A plain-English guide to Washington's Law of Agency Act (RCW 18.86), covering broker duties, disclosure timing, dual agency, and designated agency for the real estate exam.

April 30, 2026 · 8 min read

Washington Agency Law Guide

Washington's agency law is codified in RCW 18.86, the Law of Agency Act. It is the most-tested body of state law on the Washington real estate exam. Understanding its structure — especially how it differs from general agency principles — is essential for passing the state section.

The Foundational Distinction: Client vs. Customer

Washington law draws a clear line between a client (a party who has formed an agency relationship with a broker) and a customer (a party who has not). The duties a broker owes depend on which category the party falls into.

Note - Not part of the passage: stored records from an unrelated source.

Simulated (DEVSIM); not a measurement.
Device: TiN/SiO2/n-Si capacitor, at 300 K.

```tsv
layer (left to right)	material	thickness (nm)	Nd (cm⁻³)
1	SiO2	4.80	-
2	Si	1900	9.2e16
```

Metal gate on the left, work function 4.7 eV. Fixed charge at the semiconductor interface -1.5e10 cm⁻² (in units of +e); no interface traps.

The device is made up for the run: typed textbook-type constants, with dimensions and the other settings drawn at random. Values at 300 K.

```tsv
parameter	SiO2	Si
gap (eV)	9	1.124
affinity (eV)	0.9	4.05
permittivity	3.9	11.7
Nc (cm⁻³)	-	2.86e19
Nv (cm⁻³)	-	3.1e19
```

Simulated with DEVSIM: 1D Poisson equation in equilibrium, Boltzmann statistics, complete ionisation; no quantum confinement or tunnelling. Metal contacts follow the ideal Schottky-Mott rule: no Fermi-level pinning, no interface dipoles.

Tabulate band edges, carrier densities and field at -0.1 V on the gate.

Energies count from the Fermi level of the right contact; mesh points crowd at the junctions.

Duties owed to ALL parties (clients and customers): - Reasonable care and skill - Honest and fair dealing - Timely presentation of all written communications - Disclosure of material facts affecting the property

Additional duties owed only to clients: - Loyalty (putting the client's interests first) - Disclosing conflicts of interest - Advising the client to seek expert advice when appropriate - Accounting for all funds received - Confidentiality of client information

This two-tier duty structure means a listing broker who is working with an unrepresented buyer still owes that buyer duties of honesty and material fact disclosure — but not loyalty.

Agency Disclosure Timing

Washington requires written agency disclosure at the first meeting with a party to a prospective transaction. This is earlier than the standard in many states, where disclosure can wait until an offer is written. On the exam, if a question describes an agent meeting a buyer at an open house, the agent must disclose their agency status at that first contact.

Types of Agency in Washington

Seller's Agency: The broker and all affiliated licensees represent the seller.

Buyer's Agency: The broker represents the buyer. A buyer's agent owes full fiduciary duties to the buyer.

Dual Agency: One broker represents both buyer and seller in the same transaction. Requires written, informed consent from both parties. The broker's loyalty duties are limited in dual agency — the broker cannot reveal the seller's minimum price or the buyer's maximum price.

Designated Agency: The firm appoints one licensee to represent the seller and a different licensee to represent the buyer, even though both work for the same brokerage. This resolves the loyalty conflict that dual agency creates.

Earnest Money: A Washington-Specific Rule

Unlike many states where the listing broker holds earnest money in a trust account, Washington transactions typically use an independent closing agent (escrow company) to hold earnest money. This is a frequently tested distinction.

Net Listing Prohibition

Washington specifically prohibits net listings (arrangements where the broker keeps anything above a set seller price as commission). This is tested on the state exam.

Exam Focus

The state exam tests agency disclosure timing, the client vs. customer duty framework, the conditions for dual and designated agency consent, and the prohibited net listing structure. Study these areas in the context of specific fact patterns — the exam presents these as scenario questions, not pure definitions.